Midwest braces for potentially dangerous storm
By JIM SALTER
The Associated Press | February 21,2013
A wrecked car sits in the middle of US Highway 54 near downtown Wichita, Kan., as heavy snow falls on Wednesday morning.
ST. LOUIS — Hundreds of snow plows and salt spreaders took to the highways of the nation’s heartland Wednesday, preparing for a winter storm that could dump up to a foot of snow in some regions and bring dangerous freezing rain and sleet to others.
Winter storm warnings were issued from Colorado through Illinois. By midday Wednesday, heavy snow was already falling in Colorado and western Kansas.
National Weather Service meteorologist Jayson Gosselin said parts of Colorado, Kansas and northern Missouri could get 10 to 12 inches of snow. Further south, freezing rain and sleet could make driving treacherous.
Officials feared the winter storm would be the worst in the Midwest since the Groundhog Day blizzard in 2011. A two-day storm that began Feb. 1, 2011, was blamed in about two dozen deaths and left hundreds of thousands without power, some for several days. At its peak, the storm created white-out conditions so intense that Interstate 70 was shut down across the entire state of Missouri.
“We’re not going to see that type of storm, but it’s certainly the most impactful in the last two winters,” said Gosselin, who works in suburban St. Louis.
Tim Chojnacki, spokesman for the Missouri Department of Transportation, said graders, snow blowers and salt-spreading trucks were at the ready. The salt trucks planned to be out before the wintry mix arrived in the Show-Me State in hopes that the precipitation would largely melt upon impact.
Gosselin said areas like St. Louis, southern Missouri and parts of Texas, Oklahoma and Arkansas may get little to no snow, but the sleet and freezing rain could present more of a challenge. Ice accumulations could reach a half-inch in some places.

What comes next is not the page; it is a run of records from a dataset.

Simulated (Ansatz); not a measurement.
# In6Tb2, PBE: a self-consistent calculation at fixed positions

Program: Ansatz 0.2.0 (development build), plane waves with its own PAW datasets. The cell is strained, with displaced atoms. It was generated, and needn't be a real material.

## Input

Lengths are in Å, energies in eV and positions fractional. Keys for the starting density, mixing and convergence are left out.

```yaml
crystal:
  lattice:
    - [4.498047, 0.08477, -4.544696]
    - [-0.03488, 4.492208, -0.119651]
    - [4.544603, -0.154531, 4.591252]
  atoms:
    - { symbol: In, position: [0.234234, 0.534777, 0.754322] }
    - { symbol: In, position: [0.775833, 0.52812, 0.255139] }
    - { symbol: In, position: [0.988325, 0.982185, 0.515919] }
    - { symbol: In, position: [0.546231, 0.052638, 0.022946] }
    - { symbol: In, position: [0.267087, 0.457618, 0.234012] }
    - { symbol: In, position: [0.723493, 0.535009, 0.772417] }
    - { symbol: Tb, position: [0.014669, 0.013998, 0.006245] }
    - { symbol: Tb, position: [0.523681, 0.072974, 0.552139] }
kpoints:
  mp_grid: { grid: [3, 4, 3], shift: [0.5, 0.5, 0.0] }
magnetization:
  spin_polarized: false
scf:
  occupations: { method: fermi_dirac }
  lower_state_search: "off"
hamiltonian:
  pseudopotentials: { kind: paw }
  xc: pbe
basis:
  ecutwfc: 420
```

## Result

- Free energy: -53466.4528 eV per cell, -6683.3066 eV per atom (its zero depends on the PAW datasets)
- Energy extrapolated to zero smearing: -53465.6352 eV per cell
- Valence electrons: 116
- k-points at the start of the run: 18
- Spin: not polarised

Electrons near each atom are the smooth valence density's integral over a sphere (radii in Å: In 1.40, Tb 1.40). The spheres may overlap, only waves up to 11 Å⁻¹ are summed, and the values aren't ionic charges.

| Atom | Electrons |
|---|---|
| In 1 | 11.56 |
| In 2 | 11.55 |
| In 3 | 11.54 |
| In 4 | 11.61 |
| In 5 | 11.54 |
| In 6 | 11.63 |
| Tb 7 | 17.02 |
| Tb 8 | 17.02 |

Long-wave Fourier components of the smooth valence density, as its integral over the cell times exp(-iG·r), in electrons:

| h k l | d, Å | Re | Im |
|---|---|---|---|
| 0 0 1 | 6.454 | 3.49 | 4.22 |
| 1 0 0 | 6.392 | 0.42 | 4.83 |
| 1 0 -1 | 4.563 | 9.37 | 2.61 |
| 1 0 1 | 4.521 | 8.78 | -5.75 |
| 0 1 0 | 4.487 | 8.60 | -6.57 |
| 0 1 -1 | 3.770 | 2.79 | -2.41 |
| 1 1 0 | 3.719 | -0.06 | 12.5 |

“Sleet is no fun to drive on,” Gosselin said. “Especially if you get a couple of inches, which could happen. It doesn’t melt, and it’s very heavy to move. It’s difficult to shovel, you can’t really plow it and the chemicals don’t work as well.”
Colorado Department of Transportation spokeswoman Mindy Crane said hundreds of plows were being deployed for what is expected to be one of the most significant snow storms of the season. Several schools called off classes Wednesday as snow began to accumulate.
Just the threat of snow was having a big impact in Nebraska. The state legislature postponed Thursday afternoon committee hearings so lawmakers could go home before the storm arrived. Plans called for the full legislature to convene at 9 a.m. Thursday and adjourn at 11 a.m.
Meanwhile, University of Nebraska officials moved a Big 10 men’s basketball game against Iowa from Thursday to Saturday.
Also in Lincoln, Nebraska’s capital city put out a call for more “snow angels” — a program that puts volunteers in touch with those unable to remove snow from their sidewalks and driveways. Lincoln was expecting 8 inches of snow by Thursday and city ordinances require people to clear their sidewalks.
Gosselin said precipitation is generally expected to drop off as the storm makes its way east. Chicago and parts of Indiana, he said, could get about 2 inches of snow and some sleet.